U.S. automakers are celebrating their ability to continue selling gas-powered vehicles after President Donald Trump rolled back electric vehicle (EV) mandates.
Trump signed three new bills into law in June, which terminated Biden-era rules that allowed states like California to impose a national EV mandate. These rollbacks have caused companies like Ford and General Motors to scale back their EV plans and search to leverage demand for their big SUVs and commercial vehicles, The Wall Street Journal (WSJ) reported.
“This is a multibillion-dollar opportunity over the next couple of years,” Ford Motor Chief Executive Jim Farley said last week in a call to analysts.
California and several other states imposed rules that would have banned the sale of new gas-powered vehicles in their respective areas by 2035. Trump’s new rules stripped these states of those mandates and have allowed the auto industry to continue selling gas-powered engines in new vehicles, according to The WSJ.
“It’s a very, very fast speed for the auto industry,” Tyson Jominy, J.D. Power’s senior vice president of data and analytics, told the WSJ. “But it’s faster to be able to revert to an existing technology rather than tool up and prepare for a new technology.”
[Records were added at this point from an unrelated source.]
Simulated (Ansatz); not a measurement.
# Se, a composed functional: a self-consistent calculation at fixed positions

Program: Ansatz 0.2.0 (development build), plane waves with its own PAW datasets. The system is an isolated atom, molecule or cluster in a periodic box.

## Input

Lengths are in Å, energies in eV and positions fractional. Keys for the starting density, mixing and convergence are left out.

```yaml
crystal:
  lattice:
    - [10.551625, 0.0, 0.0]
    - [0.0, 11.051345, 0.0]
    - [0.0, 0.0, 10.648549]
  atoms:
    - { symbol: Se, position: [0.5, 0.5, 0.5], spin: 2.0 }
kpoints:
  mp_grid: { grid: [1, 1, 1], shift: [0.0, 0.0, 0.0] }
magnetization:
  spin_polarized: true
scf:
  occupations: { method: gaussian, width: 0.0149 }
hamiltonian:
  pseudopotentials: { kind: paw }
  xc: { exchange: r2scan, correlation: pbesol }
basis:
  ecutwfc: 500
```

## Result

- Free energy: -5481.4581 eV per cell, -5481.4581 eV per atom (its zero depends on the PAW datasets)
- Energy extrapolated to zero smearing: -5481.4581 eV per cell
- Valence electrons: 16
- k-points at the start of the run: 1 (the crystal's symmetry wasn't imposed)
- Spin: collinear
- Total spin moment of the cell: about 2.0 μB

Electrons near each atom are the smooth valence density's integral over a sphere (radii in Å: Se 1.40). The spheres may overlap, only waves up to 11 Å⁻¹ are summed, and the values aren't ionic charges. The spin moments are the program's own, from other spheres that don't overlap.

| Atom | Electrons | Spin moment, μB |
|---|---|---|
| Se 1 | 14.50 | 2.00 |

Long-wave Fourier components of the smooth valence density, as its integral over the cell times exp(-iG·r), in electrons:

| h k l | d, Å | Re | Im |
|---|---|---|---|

General Motors switched its plan to do away with combustion engines by 2035 and has instead laid out the benefits of keeping them around, The WSJ reported. General Motors CEO Mary Barra stated that her company can “appreciate the profitability” of selling gas-powered vehicles as a result of Trump’s rollbacks.
Jeep maker Stellantis said on a call with analysts that the auto provisions in Trump’s “big, beautiful bill” will make it easier for companies to produce both EVs and gas-powered vehicles.
Ford, General Motors, and Stellantis had agreed to pay nearly $10 billion on regulatory credits and fuel-economy rule-violation fines, according to The WSJ. Stellantis has expressed that it will benefit financially by no longer having to pay these fines.
Adam Lee, chairman of Maine-based Lee Auto Malls, added that large SUVs will boost companies’ sales because Americans are fond of them.
“Americans do like buying giant vehicles,” Lee said. “They’re going to see how many more giant SUVs they can pump out, because they sell a lot of them and make a lot of money on them.”